From the $49,932,724 cash consideration the transaction expenses are deducted together with any new net debt. At the moment both parties expect that Glacier will not incur any new net debt, and that the total adjustment for the transaction costs will total $5,600,000. This amount also contains the “Transaction Expense Exclusion” of $1,750,000 which is added back to the stock consideration. So the closing cash consideration will be $44,332,724 ($49,932,724 minus $5,600,000) while the closing stock consideration will be $37,908,180 ($36,158,180 plus $1,750,000). To determine the number of shares that will be delivered to pay this consideration an average share price of $11.88 will be used. The number of warrants that will be delivered is not subject to any adjustments and it’s simply a total of 2 million.

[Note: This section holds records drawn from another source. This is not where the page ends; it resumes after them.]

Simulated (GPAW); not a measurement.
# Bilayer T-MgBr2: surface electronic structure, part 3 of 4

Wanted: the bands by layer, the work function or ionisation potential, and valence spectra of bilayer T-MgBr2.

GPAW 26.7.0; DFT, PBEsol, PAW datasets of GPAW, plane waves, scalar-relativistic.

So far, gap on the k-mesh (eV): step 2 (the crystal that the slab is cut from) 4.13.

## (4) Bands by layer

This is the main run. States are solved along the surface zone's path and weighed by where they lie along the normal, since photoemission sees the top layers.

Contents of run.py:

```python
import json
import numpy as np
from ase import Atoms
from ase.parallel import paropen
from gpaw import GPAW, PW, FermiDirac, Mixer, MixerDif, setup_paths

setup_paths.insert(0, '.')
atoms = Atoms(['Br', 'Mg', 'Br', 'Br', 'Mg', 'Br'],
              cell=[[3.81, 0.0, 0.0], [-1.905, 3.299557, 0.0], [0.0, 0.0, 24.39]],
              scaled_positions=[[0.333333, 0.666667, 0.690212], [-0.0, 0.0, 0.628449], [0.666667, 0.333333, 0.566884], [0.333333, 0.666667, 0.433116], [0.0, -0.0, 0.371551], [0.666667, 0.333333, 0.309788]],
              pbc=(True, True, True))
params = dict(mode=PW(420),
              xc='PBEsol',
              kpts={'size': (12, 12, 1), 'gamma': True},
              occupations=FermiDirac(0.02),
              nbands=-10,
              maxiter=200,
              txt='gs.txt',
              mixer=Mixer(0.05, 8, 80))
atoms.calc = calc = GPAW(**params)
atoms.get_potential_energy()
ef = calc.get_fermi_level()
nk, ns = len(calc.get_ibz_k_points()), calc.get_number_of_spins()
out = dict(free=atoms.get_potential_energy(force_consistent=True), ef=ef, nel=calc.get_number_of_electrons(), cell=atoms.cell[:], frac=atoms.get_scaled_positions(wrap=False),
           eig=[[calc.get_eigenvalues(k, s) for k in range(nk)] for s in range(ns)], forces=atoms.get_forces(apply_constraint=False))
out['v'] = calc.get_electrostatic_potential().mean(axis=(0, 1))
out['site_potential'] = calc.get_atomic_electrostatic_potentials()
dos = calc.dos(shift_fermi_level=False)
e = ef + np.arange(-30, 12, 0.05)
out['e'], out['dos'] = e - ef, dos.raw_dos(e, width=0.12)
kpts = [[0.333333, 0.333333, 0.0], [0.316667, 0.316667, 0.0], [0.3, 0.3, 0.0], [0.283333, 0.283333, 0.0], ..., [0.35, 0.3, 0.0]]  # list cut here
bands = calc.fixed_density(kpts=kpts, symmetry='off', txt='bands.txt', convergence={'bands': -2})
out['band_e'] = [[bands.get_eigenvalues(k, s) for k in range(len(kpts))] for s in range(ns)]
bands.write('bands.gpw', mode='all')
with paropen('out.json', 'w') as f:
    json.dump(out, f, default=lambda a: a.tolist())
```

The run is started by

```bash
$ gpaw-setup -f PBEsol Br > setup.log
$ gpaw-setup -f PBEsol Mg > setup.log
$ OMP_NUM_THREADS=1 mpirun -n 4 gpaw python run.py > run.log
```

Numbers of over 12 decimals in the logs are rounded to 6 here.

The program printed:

Now we only need to know the number of shares that will be outstanding immediately before the merger and we can calculate the value of the various components. The number of shares outstanding at 6 October was 3,316,916. The company expects that Glacier will issue 69,400 bonus shares in connection with the merger, and there are 214,129 minority units outstanding. In addition to this there are 157,438 options outstanding with an average strike price of 15.45. These will be converted into shares based on the value of the stock and the cash component of the merger (the warrants are ignored). The per share merger consideration is roughly $12.13 plus 0.87 * $13.05 = $23.48. Now the number of shares issued for the options can be calculated as follows: (($23.48 – $15.45) / $23.48) * 157,438 = 53,858. Now we can add everything and we find a total of 3,654,303 shares that will be outstanding before the merger.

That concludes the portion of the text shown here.